He was born in Tocco da Casauria in the Province of Chieti. His father having died when he was a boy, Michetti was forced to work with a local artisan. In 1868, Michetti was awarded a stipend by the province to study at the Accademia in Naples under Domenico Morelli. Among his colleagues was Eduardo Dalbono. There he also interacted with Filippo Palizzi, Giuseppe De Nittis, and Marco De Gregorio, artists of the School of Resina. Disciplinary problems soon caused Michetti to return to Chieti. He began to spend time in Francavilla a Mare, which by 1878 would be his residence. He traveled to Paris, encouraged and supported by De Nittis, by the patron Beniamino Rotondo, and by the art merchant Reutlinger. In Paris, he exhibited in the Salon of 1872: Ritorno dall’erbaggio, Dream of Innocence, and The Pumpkin Harvest. He also exhibited at Salons in 1875 and 1876. In 1874, he befriended the Spanish painter Mariano Fortuny in Naples. In 1877, with his Corpus Christi Procession, a highly colorful, efervescent depiction of a festival, he became recognized as one of the best in the schools exhibition. The next year in Paris, he exhibited Springtime and Love, a depiction of families enjoying a hilltop above a village with a broad view of the sea and sky. At the 1880 National Exposition in Turin, Michetti exhibited Palm Sunday, the Pescatrici di londine, and i Morticelli. Gubernatis remarks on the vivaciousness of these works, and says:
success of Naples had intoxicated the mind of the young artist, and he bitterly resented that having been led astray in search of the strange and far-fetched, he had suffered shipwreck in the indecipherable. While some proclaimed that these paintings established his indisputable fame, those works had greater success than they deserved. From all sides exaggeration, and while Michetti had abandoned himself to his flaws, drifting from his eagerness to become a colorist to a display that bordered on the baroque, much to the opinion that sometimes the thrill of his palette convulsed his criterion of artist. But alongside these defects were revealed most positive qualities: the feeling and poetry of the real, unlike many others, even among the best, who do not see anything beyond their given direction of art, beyond the school which are affiliated.

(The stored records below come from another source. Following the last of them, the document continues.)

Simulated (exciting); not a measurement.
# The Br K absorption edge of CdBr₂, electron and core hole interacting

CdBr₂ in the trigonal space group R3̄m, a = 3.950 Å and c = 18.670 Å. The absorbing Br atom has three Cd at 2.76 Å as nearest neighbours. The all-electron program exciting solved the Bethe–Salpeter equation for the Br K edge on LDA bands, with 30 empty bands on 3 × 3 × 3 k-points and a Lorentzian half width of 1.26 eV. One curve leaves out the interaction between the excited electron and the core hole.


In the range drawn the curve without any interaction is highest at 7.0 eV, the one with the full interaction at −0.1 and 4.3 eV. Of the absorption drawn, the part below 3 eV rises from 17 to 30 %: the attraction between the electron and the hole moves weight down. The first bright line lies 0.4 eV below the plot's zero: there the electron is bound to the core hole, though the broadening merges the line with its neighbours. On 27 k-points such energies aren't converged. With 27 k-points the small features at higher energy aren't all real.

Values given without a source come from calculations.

At the 1881 Exhibition of Milan, he was a prolific exhibitor with 34 paintings, mostly studies of faces, full of sentiment, and seascapes, full of windblown sails. Gubernatis states that it was "a phantasmagory of form and color, that reveals the fecundity and courage of the artist". The painting Il Voto describes the zealous and ecstatic devotion of lower classes for an icon and reliquary. He is described as having a "temperament violent yet refined, restless, irrepressibly investigational". While he lived at a picturesque Francavilla al mare, and is known for his genre and pastoral scenes, his output included historic and religious themes. Later in life, he was awarded recognition. In 1896 he was named a member of the Accademia Pontaniana of Naples; in 1903, he was admitted in to the Roman Academy of St Luke; and in 1911 was named honorary president of the regional committee for the Esposizione pescarese nel 1911, in 1913 he was named to the commissione ordinatrice della Galleria nazionale d’arte moderna of Rome. In June 1909, he was nominated to be an Italian senator. He had three children, Elvira Michetti, Giorgio Michetti and Liberato. His son, Giorgio Michetti, was a World War I flying ace. Francesco Paolo Michetti died in Francavilla al Mare on March 5, 1929, after contracting pneumonia.